Whereas 2017 was the all-encompassing epitome of red-hot real estate markets across the country, 2018 started off on a quieter note.
The year kicked off with a decline in sales, as changes to the Residential Mortgage Underwriting Practices and Procedures (referred to as B20) introduced by the Office of the Superintendent of Financial Institutions (OSFI) came into effect in on January 1. And eventually sales stabilized, but we’re still not seeing those record gains and prices that made prominent headlines back in 2017.
Now, this doesn’t mean that the Canadian real estate market is going through a correction; it simply shows how the public reacted to new provincial and municipal housing policies that were meant to stabilize the market anyway. For potential home buyers who have been on the edge of their seats these past few years, these shifts in the market may be hard to digest.
Let’s take a look back on the past year and understand what 2019 may bring.
What did home sales data look like throughout 2018?
Back in March, the Canadian Real Estate Association (CREA) reported that sales volume had dropped in February by 16.9% in comparison to the same time the previous year. Data also showed that compared to the previous month, sales were down 6.5%.

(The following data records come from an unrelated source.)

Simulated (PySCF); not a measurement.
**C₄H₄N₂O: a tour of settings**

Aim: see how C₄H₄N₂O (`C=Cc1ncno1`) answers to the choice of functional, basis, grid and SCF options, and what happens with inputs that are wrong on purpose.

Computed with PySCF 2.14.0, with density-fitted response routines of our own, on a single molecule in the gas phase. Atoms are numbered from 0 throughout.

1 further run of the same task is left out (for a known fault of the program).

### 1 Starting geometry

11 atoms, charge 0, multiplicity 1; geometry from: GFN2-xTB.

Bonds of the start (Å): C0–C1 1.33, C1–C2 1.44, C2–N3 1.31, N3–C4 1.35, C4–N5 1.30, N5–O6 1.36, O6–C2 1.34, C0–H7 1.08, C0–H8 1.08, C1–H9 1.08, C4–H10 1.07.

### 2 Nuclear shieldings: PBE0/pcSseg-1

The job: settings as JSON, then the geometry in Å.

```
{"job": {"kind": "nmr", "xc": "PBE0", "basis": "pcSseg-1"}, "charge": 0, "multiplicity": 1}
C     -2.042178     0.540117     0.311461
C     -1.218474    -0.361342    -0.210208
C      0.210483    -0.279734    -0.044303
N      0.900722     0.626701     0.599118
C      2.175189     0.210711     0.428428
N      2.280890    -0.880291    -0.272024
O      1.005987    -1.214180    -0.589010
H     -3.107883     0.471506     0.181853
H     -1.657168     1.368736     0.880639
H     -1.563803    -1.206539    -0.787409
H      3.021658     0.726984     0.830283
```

By the time April rolled around, listings in Toronto soared and prices increased by five per cent compared to March. This was a welcome surprise and an obvious rebound, but things started to slow down again in August when there was a modest month-over-month increase in sales by 0.9%.
At the start of the fourth quarter, sales and prices both dropped, signalling that markets were starting to balance. November in particular was an interesting month, since Vancouver home prices fell 1.9% from a month earlier – the biggest decline in a decade for the city. And while December data is not yet available, it wouldn’t be surprising to see another decline.
Why so many swings?
Well, if you analyze the indicators, the many moods of the 2018 Canadian real estate market may start to make sense.
Serious home buyers knew that the new mortgage stress test would come into play on January 1 and affect purchasing power, so most buyers likely purchased earlier or delayed.
The Bank of Canada also made a somewhat surprising decision to increase interest rates by 25 basis points in January. The combination of these two factors likely explains the drop in sales at the top of the year. And it’s no coincidence that both prices and listings picked up in the spring since this is typically the busiest time for real estate.
However, the Bank of Canada increased interest rates again by another 25 basis points at the start of the summer, which is about the time when sales declined again. Moving into the latter half of the year, as Canada’s economy continued to stabilize, the Bank of Canada increased interest rates again in October by another 25 basis points.
Nonetheless, we can expect another shift in numbers when CREA releases the latest data. Despite these swings, real estate still remains relatively regional. The average price of a home sold in Canada was reportedly $496,800 in October, but when you exclude the greater Toronto and Vancouver areas, the average price falls just under $383,000.
What should we expect in 2019 from the housing market?
Recent headlines give way to a few educated guesses.
The United States-Mexico-Canada Agreement (USMCA) was finally signed, which will bring stability to Canada’s economy. And as a result, Bank of Montreal’s chief economist Douglas Porter believes the Bank of Canada will hike rates three times by summer of 2019 – pushing the overnight lending rate to at least 2.50%.
If this were to happen, there could be a prolonged slowdown in sales and prices as Canadians adjust to the new interest rate environment. On the other hand, Ontario Premier Doug Ford had to backtrack on his Greenbelt development plan, and it appears that the Progressive Conservatives in Ontario want to do something to ease real estate prices.
This may sound like a positive development, but any new policy introduced by the government could also have a reverse effect, which means prices could go up. It’s clear that municipal, provincial and federal governments have all recognized over the last few years that homeownership is becoming increasingly difficult for Canadians.
Policies they’ve introduced as well as rising interest rates have slowed down sales and prices, but Canadian debt levels still remain high. As the markets change, we’ll have the latest updates for you. But if you’re in the market right now, it’s still in your interest to do your research, shop around, and don’t forget to look for the best rate on your mortgage.